There are soft hats and hard hats. The hard hats, such as bowlers, gave entry to a better class of society and were associated with men who were expected to go places. Trilbies could be considered flippant and were known to compromise many a career in banking, whereas an Anthony Eden, with its pretentious brim, suggested a certain gravitas and commanded respect for politicians who aspired to high office. Chefs and dunces had always favoured tall hats for reasons that have never been satisfactorily explained. Although bishops also wore tall pointed hats these will be treated, out of deference, under the heading of ‘Ecclesiastical Hats’.
Up to this point, I seem to have concentrated too much on male attire. Yet, there are certain female hats that I have good reason to remember well. One of the first was worn by my mother. My older brothers were already at school and my father claimed to have a doctor’s line to excuse him from accompanying my mother when she went shopping for a hat in the Gallowgate. So it was down to me at the age of four and a half. I remember well how we rushed home that day with the new hat in its box and how my mother tried it on in front of the mirror. Then she turned to me with, ‘Why on earth did you let me buy a hat like that?’ I had come of age.
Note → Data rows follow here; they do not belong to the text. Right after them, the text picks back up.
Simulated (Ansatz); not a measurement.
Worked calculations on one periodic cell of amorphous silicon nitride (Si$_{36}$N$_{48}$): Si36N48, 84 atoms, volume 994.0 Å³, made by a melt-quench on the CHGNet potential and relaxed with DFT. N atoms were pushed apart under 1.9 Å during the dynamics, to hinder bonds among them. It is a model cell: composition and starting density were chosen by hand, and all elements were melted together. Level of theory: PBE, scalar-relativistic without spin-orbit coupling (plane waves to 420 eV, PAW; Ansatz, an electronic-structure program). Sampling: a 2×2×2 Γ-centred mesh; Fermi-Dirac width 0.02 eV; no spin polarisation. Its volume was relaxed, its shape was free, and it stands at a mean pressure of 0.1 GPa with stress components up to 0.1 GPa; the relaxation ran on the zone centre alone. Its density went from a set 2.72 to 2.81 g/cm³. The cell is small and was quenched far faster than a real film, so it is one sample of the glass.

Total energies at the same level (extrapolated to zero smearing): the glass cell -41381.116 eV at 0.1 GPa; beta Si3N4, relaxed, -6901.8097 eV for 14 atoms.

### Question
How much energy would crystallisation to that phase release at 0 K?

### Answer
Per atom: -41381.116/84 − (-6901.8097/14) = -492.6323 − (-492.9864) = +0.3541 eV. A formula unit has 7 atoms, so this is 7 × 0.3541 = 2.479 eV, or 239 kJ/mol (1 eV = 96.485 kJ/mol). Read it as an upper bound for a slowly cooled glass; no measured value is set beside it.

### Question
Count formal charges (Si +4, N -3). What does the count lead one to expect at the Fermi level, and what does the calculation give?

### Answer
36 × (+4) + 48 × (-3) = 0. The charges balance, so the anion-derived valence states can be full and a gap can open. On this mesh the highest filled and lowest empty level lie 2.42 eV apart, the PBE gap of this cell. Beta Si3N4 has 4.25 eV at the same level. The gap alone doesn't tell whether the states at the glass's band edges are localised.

In later years, when I started school, the hat worn by one of my primary teachers left its mark on me in more ways than one. It was more of a threat then a hat. I understand now that it was called a ‘cloche’, from the French for anything shaped like a bell. It was as near to a German helmet as was possible without seeming to be unpatriotic during World War II. Even as infants we were not surprised that she, hat and all, was one of the first to volunteer for military service. I should mention, in passing, that the same teacher appeared to remove her hat during lessons. Her dark hair, however, was cut in exactly the same shape as the hat and was equally threatening.
I have more recent and happier memories of a parishioner who had a hat for every season in the liturgical year; green for the Ordinary Sundays of the year, purple for Lent and Ember Days, white for the Easter Season and, of course, black for funerals. She also wore hats that broadcast ahead of her arrival the mood she was in. There were friendly hats, short-tempered hats, challenging hats, ‘who do you think you are looking at’ hats.
Which of my generation can ever forget the hats favoured by Carmen Miranda? These were clearly the product of the banana plantations and orange groves of Latin America with the occasional bunch of grapes thrown in. Her hats were believed to follow the rotation of crops in that part of the world.
As we enter the sanctuary of the church we discover that we have only been scraping the surface of hats, some of them so exotic that they are kept under lock and key and can be seen only in museums. The Papal Tiara is really three hats rolled into one and was last seen on the head of Pope Paul VI. He had little choice but to wear it on the occasion of his coronation on the 16th of October 1963, the Feast of Saint Hedwig no less. The citizens of the industrial city of Milan, where he was Cardinal Archbishop, gifted it to him, on the occasion of his election as Pope. It was made from stainless steel and is now housed in the crypt of the National Shrine of The Immaculate Conception in Washington DC where it attracts no end of visitors. With the prospect of the beatification of Paul VI in October 2014, this may prove to have been a good investment.
Recent years have seen the brief revival of the papal Camauro (etymology doubtful) favoured by Pope John XXIII on rare occasions, and last seen on the head of Benedict XVI. It dates from the days before central heating when the Vatican Palace was so drafty that a warm woolly hat was called for. The portrait of many a medieval Pope is greatly enhanced by the wearing of the Camauro. Mind you, Pope Julius II doesn’t look too pleased with his.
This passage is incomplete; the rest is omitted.